Image Source: Globe Post
Local – According to the Director of Programmes at Save The Children South Africa, Megan Briede, South African children remain at constant threat, with abuse, neglect and exploitation showing no signs of declining. Her remarks came as the country observes Child Protection Week, an occasion that this year falls against a backdrop of growing concern about whether South Africa is doing enough to keep its children safe.
She said the deepening social crises gripping communities, including poverty, unemployment, substance abuse and the breakdown of family structures, were continuing to drive children’s vulnerability to dangerous levels.
“We are not seeing a decline in child abuse, neglect and exploitation of children. And as the social environment in which they’re living continues to have challenges, such as poverty, we continue to see children’s risk growing. Particularly in incidents of sexual abuse are very high.”
A Persistent Problem
One of the most alarming patterns Briede highlighted was the problem’s persistence rather than its isolated nature. She argued that South Africa’s failure to centre children in budget planning at all levels of government was a key structural obstacle to meaningful progress.
She pointed specifically to the way budgeting decisions at every level of government consistently sideline children’s needs in favour of other priorities, warning that this carries long-term consequences for the country as a whole.

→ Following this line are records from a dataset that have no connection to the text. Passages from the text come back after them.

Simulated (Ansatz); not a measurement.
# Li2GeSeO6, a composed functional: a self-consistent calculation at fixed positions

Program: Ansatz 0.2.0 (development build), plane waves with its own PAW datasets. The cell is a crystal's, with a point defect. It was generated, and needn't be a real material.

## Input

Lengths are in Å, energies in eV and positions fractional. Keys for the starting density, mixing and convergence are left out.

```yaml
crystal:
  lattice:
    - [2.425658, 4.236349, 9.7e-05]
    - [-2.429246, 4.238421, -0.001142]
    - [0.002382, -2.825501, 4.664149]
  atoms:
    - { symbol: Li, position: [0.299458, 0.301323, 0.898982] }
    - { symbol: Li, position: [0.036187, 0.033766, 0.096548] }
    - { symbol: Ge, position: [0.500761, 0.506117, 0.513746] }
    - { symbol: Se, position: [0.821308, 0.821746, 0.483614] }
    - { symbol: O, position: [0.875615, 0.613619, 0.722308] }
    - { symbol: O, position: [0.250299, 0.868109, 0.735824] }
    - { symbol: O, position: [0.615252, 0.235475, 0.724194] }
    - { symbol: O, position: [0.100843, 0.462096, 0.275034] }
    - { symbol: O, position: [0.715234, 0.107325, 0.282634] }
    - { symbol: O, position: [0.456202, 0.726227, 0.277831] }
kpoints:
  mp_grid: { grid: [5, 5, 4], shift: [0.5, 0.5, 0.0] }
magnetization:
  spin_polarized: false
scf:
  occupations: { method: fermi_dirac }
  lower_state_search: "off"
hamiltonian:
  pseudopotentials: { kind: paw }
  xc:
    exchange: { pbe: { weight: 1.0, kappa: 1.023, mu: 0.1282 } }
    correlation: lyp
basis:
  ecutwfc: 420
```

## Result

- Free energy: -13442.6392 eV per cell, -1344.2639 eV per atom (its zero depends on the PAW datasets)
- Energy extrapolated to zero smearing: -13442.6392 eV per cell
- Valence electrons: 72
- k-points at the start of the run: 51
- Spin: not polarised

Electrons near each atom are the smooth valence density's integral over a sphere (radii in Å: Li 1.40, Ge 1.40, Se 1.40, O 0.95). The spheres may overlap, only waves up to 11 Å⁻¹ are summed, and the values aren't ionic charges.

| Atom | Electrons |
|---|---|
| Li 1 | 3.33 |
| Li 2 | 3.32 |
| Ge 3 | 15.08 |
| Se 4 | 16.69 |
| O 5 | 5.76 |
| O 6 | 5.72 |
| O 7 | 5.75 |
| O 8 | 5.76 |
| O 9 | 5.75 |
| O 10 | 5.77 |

“If our children are not safe and are not growing up safe, then we’re not creating adults that are going to be able to effectively run our country. And many of these child abuses that you mention, the most concerning aspect is the fact that they happen within homes and in trusted environments.”
Abuse Closest to Home
Briede also addressed the troubling reality that abuse most frequently occurs within the home, carried out by people children know and trust. The economic dependency many families have on perpetrators makes reporting incredibly difficult, with children often effectively silenced by circumstances beyond their control.
Compounding the problem is a response system that lets children down at their most vulnerable, leaving those who do report abuse with little reason to ever do so again, and in rural areas, the distance to the nearest police station only deepens that failure.
“If I report, will I actually get the help that I need, or will I have just exposed myself and actually made the situation worse? So our response system is part of the challenge, and we’re seeing particularly in rural communities for children, you might go and do the talk at a school, but a police station, for example, would be an hour’s walk.”